LIFE IN COMMON LAND
Common land management, a sustainable model for conservation and rural development within Special Areas of Conservation. LIFE16 NAT/ES/000707
The project is born to reverse the various threats menacing the target habitats in Serra do Xistral, from which we may highlight the following: the progressive abandonment of traditional land use –mainly grazing practices—, which results in altered landscape composition and configuration; the ambiguity and vagueness of environmental management guidelines; the degradation of habitats that depend on human activities; climate change; and the strenuous conditions of mountain areas, which lead to a gradual loss of the local population.
One of the key elements of the project is the use of collaborative tools with the capacity to generate synergies across common lands, the various administrations and society in general. The aim is to build cooperation frameworks geared towards the economic development and the environmental preservation of areas with high ecological value, such as Serra do Xistral.
One of the key elements of the project is the use of collaborative tools with the capacity to generate synergies across common lands, the various administrations and society in general.
With demonstrative purposes, a methodology of participatory management based on conservation results will be implemented, assessed and disseminated for the management of bog and wet heath mosaics –traditionally subject to extensive grazing in the Special Area of Conservation of Serra do Xistral.
A payment scheme in exchange for conservation results will be designed and implemented for those communities whose farming activities have a positive impact on the conservation of the target habitats. The resulting agri-environmental schemes may be used in the drafting of the next Rural Development Plan for Galicia. To that end, we rely on the commitment of the Xunta de Galicia (Galicia's Regional Government).
One of the peculiarities to be tackled in the implementation of the aforementioned management models is the specific typology of collective tenure of the land in Galicia; more specifically, the legal form of montes veciñais en man común. These are privately and collectively owned (as per the concepts of Germanic law), with the locals holding the title and common rights provided they have their habitual residence in one of the nearby population entities (civil parishes and smaller population units) to which the exploitation rights of the land would traditionally have been ascribed to. Therefore, the status of co-proprietor or commoner (comunero in Spanish) relies on residing habitually in the population in question. In practice, this means that the community holding the title of the land varies in accordance to the current list of residents and is affected by events such as the abandonment or closure of any of the local households.

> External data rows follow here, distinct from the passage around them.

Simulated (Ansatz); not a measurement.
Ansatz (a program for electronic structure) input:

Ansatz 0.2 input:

The peculiar form of land tenure inherent to this type of ownership will entail the need to adjust the schemes currently operating in other Atlantic regions (even when they also belong to the communal management sphere) to the socio-economic and cultural reality of Galicia. Thus, a possibility opens to play a demonstrative role for those areas which, although outside the Atlantic region, do keep in place a similar joint-tenure system –be it in other areas of the Galician Autonomous Community or in Asturias, Castilla-León and Portugal.
The aim is to build cooperation frameworks geared towards the socio-economic and environmental development of an area of high ecological value, such as Serra do Xistral.
The scheme of payments in exchange for conservation results will be exportable to other High Nature Value Farming Systems with similar joint-tenure systems for the land in Galicia, Asturias, Castilla-León and Portugal.
Montes veciñais en man común are privately and collectively tenured, their ownership belonging to the local communities as social groups –provided that those lands have customarily been exploited under community ownership, with no quota assignments, by the members of said communities as local inhabitants of the area.
This methodology will include as an innovation the use of drones to monitor habitat conservation status and will be applied to the actual management of protected areas –for the first time ever in Galicia— within the framework of the project LIFE IN COMMON LAND. This will provide a significant advantage in terms of cost-effectivity in comparison to the tracking systems currently employed to monitor conservation results, which are solely based on field trips.
LIFE in COMMON LAND stems from several management bodies in the field of agroforestry detecting a set of conservation issues and social conflicts related to the bog and Atlantic wet heaths mosaic, tightly bound to High Nature Value Farming Systems present in the SAC Serra do Xistral.